How could I release gpu memory of keras


Training models with kcross validation(5 cross), using tensorflow as back end.

Every time the program start to train the last model, keras always complain it is running out of memory, I call gc after every model are trained, any idea how to release the memory of gpu occupied by keras?

for i, (train, validate) in enumerate(skf):
	model, im_dim = mc.generate_model(parsed_json["keras_model"], parsed_json["custom_model"], parsed_json["top_model_index"], parsed_json["learning_rate"])
	training_data = _generate_train_data(im_dim, parsed_json["train_dir"], int(parsed_json["train_batch_size"]))
	testing_data = _generate_train_data(im_dim, parsed_json["val_dir"], int(parsed_json["test_batch_size"]))

	checkpoint = ModelCheckpoint(parsed_json["trained_model_name"] + "cross" + str(index) + ".h5", monitor='val_loss', verbose=0, 
                                 save_best_only=True, save_weights_only=False, mode='auto', period=1)
	index = index + 1
	callback_list = [checkpoint]
	start_time = time.time()

	training_history = model.fit_generator(training_data,
                                           nb_epoch = int(parsed_json["nb_epoch"]),
                                           callbacks = callback_list)

	gc.collect() //cross my finger and beg gc can help me release memory


Is your last model the exact same as previous models? Or is it a different architecture?
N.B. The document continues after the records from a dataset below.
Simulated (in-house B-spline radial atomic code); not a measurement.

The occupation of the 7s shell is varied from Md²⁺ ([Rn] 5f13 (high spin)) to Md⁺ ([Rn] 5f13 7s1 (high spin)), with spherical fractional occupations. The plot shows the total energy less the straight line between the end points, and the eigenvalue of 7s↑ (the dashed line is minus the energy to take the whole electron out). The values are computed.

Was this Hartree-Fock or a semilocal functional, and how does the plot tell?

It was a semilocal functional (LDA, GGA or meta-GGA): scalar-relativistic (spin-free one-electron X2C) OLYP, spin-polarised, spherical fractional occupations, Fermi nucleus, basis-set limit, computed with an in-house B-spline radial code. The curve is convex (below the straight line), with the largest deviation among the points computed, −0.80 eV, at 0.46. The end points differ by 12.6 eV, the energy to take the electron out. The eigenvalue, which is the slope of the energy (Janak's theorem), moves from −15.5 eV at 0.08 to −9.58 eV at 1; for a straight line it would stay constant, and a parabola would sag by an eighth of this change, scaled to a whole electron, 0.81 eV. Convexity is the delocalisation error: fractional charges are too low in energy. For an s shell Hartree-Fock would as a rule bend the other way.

same model, change nothing, to help gc release, I add one more line before I call it

model = None

Any recommended way to force python release memory? I search by google, some posts say gc.collect() will force gc of python release non-reference memory, but it do not work in this case, wonder what happen, do keras allocate memory globally?


Try del model That should immediately remove the model variable from memory.


Thanks, I try this

del model

Still have no luck. do keras got memory leak issue?


Can you copy and paste the error message here?

(Vitor A Batista) #7

I was having exactly same issue. I solved by also deleting the training_history variable. Here is my piece of code that doesn’t have memory leakage. Looks like training_history keeps some pointer to GPU memory.

for fold, (train_clusters_index, valid_clusters_index) in enumerate(kf):
	model = create_model(TRAINABLE_VGG, include_top=INCLUDE_TOP)

	train_fold_id = folds.index[folds.isin(clusters[train_clusters_index])]
	valid_fold_id = folds.index[folds.isin(clusters[valid_clusters_index])]

	train_index = np.where(np.in1d(train_id, train_fold_id))[0]
	valid_index = np.where(np.in1d(train_id, valid_fold_id))[0]

	if SAMPLE < 1:
		train_index = subsample(train_index, SAMPLE)
		valid_index = subsample(valid_index, SAMPLE)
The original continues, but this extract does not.